SUPPORTING NORTHERN ONTARIO ARTS

Making Stuff Together Is Social Glue

"You can’t easily dehumanize someone when you’re both struggling to get the proportions of a sketch right."

Using community art to heal social polarization and combat misinformation in rural Northern Ontario.

When was the last time you actually spoke to a neighbor instead of just doomscrolling their spicy political takes?

Living in the North means our small town energy is our greatest strength and our biggest liability. Lately, it feels like we’re all vibrating on different frequencies, fueled by whatever garbage the algorithm fed us at 2:00 AM. In places like Thunder Bay or Dryden, the distance between people isn't just measured in kilometers of muskeg; it's measured in the absolute walls we’ve built around our opinions. We’re losing the plot because we’ve forgotten how to see the human across the table. When the local Facebook group becomes a war zone, the actual community—the real-life, breathing version—starts to crumble.

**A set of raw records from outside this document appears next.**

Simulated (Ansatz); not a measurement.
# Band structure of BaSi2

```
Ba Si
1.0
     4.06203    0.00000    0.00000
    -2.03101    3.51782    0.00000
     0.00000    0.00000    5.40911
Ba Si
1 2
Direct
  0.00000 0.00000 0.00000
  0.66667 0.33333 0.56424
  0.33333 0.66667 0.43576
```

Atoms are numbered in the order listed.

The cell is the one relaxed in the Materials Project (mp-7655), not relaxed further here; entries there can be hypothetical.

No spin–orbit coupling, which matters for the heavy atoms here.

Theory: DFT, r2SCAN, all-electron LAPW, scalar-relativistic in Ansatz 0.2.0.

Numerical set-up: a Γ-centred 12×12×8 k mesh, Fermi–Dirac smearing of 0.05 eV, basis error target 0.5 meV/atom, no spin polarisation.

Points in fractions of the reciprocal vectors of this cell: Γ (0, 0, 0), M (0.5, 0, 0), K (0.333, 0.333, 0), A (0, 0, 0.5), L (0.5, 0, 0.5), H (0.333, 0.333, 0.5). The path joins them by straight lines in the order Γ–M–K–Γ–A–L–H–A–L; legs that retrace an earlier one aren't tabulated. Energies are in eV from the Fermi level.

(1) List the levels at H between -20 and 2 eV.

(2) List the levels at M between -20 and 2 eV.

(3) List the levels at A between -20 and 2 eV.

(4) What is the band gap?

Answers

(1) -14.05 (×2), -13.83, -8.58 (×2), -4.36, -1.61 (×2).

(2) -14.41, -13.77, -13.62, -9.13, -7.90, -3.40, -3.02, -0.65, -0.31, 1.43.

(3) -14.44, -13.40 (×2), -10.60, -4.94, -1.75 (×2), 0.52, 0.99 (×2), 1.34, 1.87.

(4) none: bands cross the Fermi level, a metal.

This is where the arts actually do the heavy lifting, and no, I don’t mean some high-concept installation that nobody understands. I’m talking about the raw, gritty work of making things together in a room. Whether it's a community mural, a zine-making workshop, or a tiny music fest, art forces us to exist in a shared reality. You can’t easily dehumanize someone when you’re both struggling to get the proportions of a sketch right or trying to harmonize a difficult bridge. It creates a third space where the goal isn't to win an argument, but to build something that didn't exist ten minutes ago.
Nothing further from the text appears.